Options for Thermal Bridging
23 Aug 2021
Architects know that a well-insulated dwelling is key to achieving low emission rates on new build developments. High specification windows and thick quantities of insulation in the walls, floors and roofs means less heat can escape from the building, reducing energy demand and lowering fuel bills.
Taking consideration of heat loss through Thermal Bridging is just as important, but this is often overlooked by designers.
This is where heat from a building escapes through corners and joints; Wherever there’s a break in the insulation layer, you’ll find a thermal bridge.
The majority of smaller housebuilders in the country follow a guidance manual called Accredited Construction Details (ACD). This is a standardised set of best practice building techniques to reduce heat loss through a building’s thermal breaks.
But ACDs were drawn up twenty years ago, and building techniques have moved on.
When Approved Document Part L changes next year, the option to use ACDs in SAP calculations is being removed. This means that, from next year, designers will need to find alternative ways of limiting heat loss through the thermal bridges in their developments.
So, what are the alternatives?
Option 1 is ignore them, but that’s not going to be viable. A dwelling that needs to comply with the new energy and emission targets won’t get anywhere near compliance if default thermal bridging assumptions are used.
Option 2 is to use Government Approved Details. This is a new online library of junctions which is being created by the Building Research Establishment (BRE). Just like the old ACD library, the junctions are standardised and free for anyone to use. We expect most smaller housebuilders will take this option because it’s free, although the improvements in SAP won’t be anything special.
Option 3 is to use manufacturer supplied data. Many insulation, lintel and balcony providers have produced their own thermal bridging calculations specific to their products. If your company buys products directly from the manufacturer, ask if they have psi-value or thermal bridging calculations available. This approach usually gives a boost to the performance of SAP calculations.

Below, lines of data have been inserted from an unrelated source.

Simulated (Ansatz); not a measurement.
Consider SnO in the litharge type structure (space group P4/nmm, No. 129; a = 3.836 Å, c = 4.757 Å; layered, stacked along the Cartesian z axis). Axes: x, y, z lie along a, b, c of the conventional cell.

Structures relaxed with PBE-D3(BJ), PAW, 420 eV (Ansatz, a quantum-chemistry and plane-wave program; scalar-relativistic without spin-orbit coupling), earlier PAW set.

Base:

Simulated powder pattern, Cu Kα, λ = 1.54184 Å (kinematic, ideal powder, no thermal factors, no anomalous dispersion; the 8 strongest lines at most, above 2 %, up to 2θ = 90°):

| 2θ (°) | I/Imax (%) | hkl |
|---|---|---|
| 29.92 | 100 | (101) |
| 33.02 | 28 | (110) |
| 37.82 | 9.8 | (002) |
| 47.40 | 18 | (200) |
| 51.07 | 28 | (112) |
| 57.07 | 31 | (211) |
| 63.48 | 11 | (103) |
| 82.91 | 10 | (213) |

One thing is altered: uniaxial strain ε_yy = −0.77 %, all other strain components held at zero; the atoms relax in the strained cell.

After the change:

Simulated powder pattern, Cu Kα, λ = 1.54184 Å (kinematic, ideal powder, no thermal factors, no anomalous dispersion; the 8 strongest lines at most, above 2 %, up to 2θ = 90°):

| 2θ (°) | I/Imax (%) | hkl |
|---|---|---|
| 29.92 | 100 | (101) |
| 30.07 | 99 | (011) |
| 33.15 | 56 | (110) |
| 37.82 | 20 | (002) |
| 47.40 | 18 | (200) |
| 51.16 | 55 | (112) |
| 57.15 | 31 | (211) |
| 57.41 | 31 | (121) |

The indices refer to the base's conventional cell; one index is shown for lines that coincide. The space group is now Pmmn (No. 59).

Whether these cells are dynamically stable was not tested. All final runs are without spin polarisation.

Finally, option 4 is go bespoke. Larger housebuilders already take this approach, and we’re expecting many more construction companies to follow when the targets change. Once a developer has commissioned their own psi-value calculations, the same results can be used on all future construction sites, providing their specification doesn’t change. The initial cost of the calculations makes sense when you can show improvements on hundreds of SAP results for years to come.
Reducing heat loss through Thermal Bridging will be an essential puzzle piece when complying with the Future Homes Standard targets. But it’s not the only puzzle piece, and high efficiency standards will be required across the specification to meet overall compliance.